This post was authored by John Dilley and first appeared on LinkedIn: https://www.linkedin.com/pulse/how-much-does-network-latency-really-matter-john-dilley/
Does lower network latency make a difference to performance? We absolutely think so!
When I described the Programmable Edge concept to my father, a career scientist with deep research and teaching experience, he said, “Light can circle the Earth 7 times in a second, how much difference does even a thousand miles really make?” It’s a great question – he always finds challenging questions (ask for a story about that some time!).
Putting servers at the network edge reduces network latency (round trip time) for clients and I assert that this makes applications faster and more highly available. The “edge” as I use the term is as close as you (the application owner) can get to your end users. It’s not easy to put software in hundreds of locations, so should you really invest in deploying apps at the edge?
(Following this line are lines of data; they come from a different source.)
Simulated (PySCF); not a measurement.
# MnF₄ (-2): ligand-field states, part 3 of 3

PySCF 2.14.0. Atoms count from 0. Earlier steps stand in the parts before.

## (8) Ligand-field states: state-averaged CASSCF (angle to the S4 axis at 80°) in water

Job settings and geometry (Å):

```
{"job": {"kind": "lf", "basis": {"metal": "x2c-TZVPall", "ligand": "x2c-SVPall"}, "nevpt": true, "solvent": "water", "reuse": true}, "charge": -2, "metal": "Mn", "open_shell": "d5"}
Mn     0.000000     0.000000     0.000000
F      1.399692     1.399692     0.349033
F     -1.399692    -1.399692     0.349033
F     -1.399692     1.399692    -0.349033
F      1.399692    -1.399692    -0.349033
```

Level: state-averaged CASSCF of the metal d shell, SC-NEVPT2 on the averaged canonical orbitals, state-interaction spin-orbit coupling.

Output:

Let’s frame the question like this:
How does latency affect web application response time?
First, I’m sure you agree that response time matters (a lot) to a web-based business. Many studies have linked response time to improved user engagement and e-commerce conversion rates and fast response time becomes more important every year.
Web page response time is the total time your browser took to fetch and render the page. Allow me to dip into network queuing theory to formalize a few terms before we go on.
- Network Latency: The minimum (latent) time a packet takes to get from here to there. We normally talk in terms of round-trip time (RTT), which is the delay there and back.
- Queuing Delay: The time spent waiting in a queue – perhaps in a router as your packet moves from network to network between your browser and the server. Or delay waiting for access to resources on an overloaded server. I’ll call it QD below.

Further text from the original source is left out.